Straight-up brilliance from Andrew Preslar:
"This is me chiming in on CFA and the American unclean, or at least not exactly urbane, bourgeois masses who have been making their way to that most excellent fast-food restaurant on this day:
As long as there have been what can properly be called human societies, people have been in the habit of congregating together and celebrating what they hold dear. In the case at hand, folks are gathering at...
As long as there have been what can properly be called human societies, people have been in the habit of congregating together and celebrating what they hold dear. In the case at hand, folks are gathering at...

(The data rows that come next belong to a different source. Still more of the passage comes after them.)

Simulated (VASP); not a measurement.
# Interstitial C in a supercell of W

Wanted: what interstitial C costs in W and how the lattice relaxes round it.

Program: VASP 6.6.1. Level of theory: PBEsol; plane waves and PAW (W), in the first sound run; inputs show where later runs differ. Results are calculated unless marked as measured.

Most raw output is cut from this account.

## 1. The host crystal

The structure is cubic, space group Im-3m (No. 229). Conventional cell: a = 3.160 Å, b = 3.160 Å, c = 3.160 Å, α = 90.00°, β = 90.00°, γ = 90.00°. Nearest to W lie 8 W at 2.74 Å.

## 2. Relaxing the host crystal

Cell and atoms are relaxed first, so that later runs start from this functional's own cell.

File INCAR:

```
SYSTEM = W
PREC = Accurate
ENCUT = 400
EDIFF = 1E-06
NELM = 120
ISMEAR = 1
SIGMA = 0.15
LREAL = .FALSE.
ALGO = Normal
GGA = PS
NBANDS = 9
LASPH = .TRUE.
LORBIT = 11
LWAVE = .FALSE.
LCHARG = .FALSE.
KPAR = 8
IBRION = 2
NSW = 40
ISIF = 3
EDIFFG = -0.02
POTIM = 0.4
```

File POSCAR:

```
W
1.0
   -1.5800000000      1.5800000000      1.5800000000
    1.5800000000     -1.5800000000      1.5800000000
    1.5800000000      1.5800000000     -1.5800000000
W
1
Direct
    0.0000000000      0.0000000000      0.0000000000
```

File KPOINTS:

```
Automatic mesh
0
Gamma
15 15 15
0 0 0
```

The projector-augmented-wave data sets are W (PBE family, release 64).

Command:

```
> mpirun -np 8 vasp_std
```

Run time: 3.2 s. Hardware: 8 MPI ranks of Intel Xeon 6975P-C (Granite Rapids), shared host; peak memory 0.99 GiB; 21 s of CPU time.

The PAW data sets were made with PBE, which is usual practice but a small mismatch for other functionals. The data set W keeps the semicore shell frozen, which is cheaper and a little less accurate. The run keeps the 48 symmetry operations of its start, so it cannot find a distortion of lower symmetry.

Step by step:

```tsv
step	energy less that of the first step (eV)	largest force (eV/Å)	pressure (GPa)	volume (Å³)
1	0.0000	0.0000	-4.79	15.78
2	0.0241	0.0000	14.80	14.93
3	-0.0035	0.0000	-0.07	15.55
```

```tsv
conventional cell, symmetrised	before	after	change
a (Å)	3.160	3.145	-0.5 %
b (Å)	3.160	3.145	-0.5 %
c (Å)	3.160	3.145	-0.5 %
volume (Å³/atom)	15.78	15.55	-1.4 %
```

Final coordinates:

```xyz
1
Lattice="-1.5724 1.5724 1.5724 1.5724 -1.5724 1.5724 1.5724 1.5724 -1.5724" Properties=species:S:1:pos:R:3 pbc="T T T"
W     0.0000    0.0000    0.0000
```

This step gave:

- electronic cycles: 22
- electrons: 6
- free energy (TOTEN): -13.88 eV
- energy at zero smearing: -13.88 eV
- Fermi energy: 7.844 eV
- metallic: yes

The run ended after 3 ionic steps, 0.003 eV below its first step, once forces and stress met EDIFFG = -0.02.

CFA, primarily in the South where the majority of those restaurants are located, to celebrate the institution of marriage. It bears remembering that "those people" are not buying CFA sandwiches and then going to gay bars to shove the sandwiches in the faces of other people. They are going to CFA and eating there, together, as people who love and support the institution of marriage, and who love and support persons who are not afraid to publicly affirm marriage, in a positive way, without lapsing into hate speech or in any way attacking homosexual persons or other persons who mistakenly believe that the institution of marriage can be realized by homosexual unions.
(Click the following link to read what CFA president Dan Cathy actually said about marriage: http://www.bpnews.net/bpnews.asp?ID=38271 .)
If some CFA supporters do in fact hate homosexuals, then shame on them. But shame also on those, like some would-be-trendy sniffers at the bourgeois patrons of CFA, who cannot tell the difference between supporting marriage and attacking the enemies of marriage. Shame on the silly and shallow thinkers who think that every celebration is no more than a fear-fueled reaction, an exercise in bigotry. Make no mistake about it: There is often an element of defensiveness mingled in cultural movements. The case at hand is a case in point. Those who would have the state redefine marriage are in fact enemies of marriage, and in that way enemies of God who instituted marriage, and enemies of Christ who hallowed marriage by his presence and wonder-working at the marriage celebration in Cana, who elevated this natural institution to become a sacrament of the New Covenant, by which baptized Christians receive the grace of God in their lives together--unto salvation. If you agree with this, and you care at all about humanity, and God, and Jesus, then you are bound to be a bit defensive over the current debate regarding marriage. And you should be.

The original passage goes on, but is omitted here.